Issue debugging and monitoring guide

In order to debug issues happening in production, you need to get as much information as possible on the issue. It helps reproducing or directly fixing the issue. In addition, you want to monitor it to see how it evolves or if it is fixed for good.

The tools used at SWH to get insights on issue happening in production are Sentry and Kibana.

Sentry overview

SWH instance URL: https://sentry.softwareheritage.org/

The service requires a login password pair to access, but does not require the SWH VPN access. To sign up, click “Request to join” and provide your SWH developer email address for the admins to create the account.

Official documentation: https://docs.sentry.io/product/

Sentry is specifically geared towards debugging production issues. In the “Issues” pane, it presents issues grouped by similarity with statistics about their occurrence. Issues can be filtered by:

  • project (i.e. SWH service repository), e.g. “swh-loader-core” or “swh-vault”;

  • environment, e.g. “production” or “staging”;

  • time range.

Viewing a particular issue, you can access:

  • the execution trace at the point of error, with pretty-printed local variables at each stack frame, as you would get in a post-mortem debugging session;

  • contextual metadata about the running environment, which includes:

    • the first and last occurrence as detected by Sentry,

    • corresponding component versions,

    • installed packages,

    • entrypoint parameters,

    • runtime environment such as the interpreter version, the hostname¸ or the logging configuration.
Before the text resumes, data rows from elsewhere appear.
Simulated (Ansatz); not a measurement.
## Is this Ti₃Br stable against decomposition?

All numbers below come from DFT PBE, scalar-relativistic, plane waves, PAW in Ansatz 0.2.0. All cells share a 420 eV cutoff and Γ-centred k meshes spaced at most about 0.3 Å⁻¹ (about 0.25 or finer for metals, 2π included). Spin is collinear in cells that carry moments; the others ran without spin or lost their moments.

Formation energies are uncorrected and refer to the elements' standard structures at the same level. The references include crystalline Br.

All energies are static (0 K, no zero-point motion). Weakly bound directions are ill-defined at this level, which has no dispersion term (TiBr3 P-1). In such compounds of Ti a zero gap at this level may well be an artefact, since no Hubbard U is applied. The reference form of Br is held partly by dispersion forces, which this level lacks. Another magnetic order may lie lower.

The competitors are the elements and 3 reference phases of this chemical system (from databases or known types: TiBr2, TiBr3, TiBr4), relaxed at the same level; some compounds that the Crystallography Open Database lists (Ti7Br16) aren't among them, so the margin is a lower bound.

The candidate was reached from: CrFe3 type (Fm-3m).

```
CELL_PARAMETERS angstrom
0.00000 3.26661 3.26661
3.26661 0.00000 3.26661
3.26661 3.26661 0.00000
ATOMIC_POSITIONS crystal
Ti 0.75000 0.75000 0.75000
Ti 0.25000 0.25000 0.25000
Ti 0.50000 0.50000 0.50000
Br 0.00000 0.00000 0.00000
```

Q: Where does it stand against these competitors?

  • the breadcrumbs view, which shows several event log lines produced in the same run prior to the error. These are not the logs produced by the application, but events gathered through Sentry integrations.

Debugging SWH services with Sentry

Here we show a specific type of issue that is characteristic of microservice architectures as implemented at SWH. One difficulty may arise in finding where an issue originates, because the execution is split between multiple services. It results in a chain of linked issues, potentially one for each service involved.

Errors of type RemoteException encapsulate an error occurring in the service called through a RPC mechanism. If the information encapsulated in this top-level error is not sufficient, one would search for complementary traces by filtering the “Issues” view by the linked service’s project name.

Example:

Sentry issue: https://sentry.softwareheritage.org/organizations/swh/issues/5026/?project=11

The error appear as <RemoteException 500 HttpResponseError: ['Download stream interrupted.']> A request from a vault cooker to the storage service had a network error.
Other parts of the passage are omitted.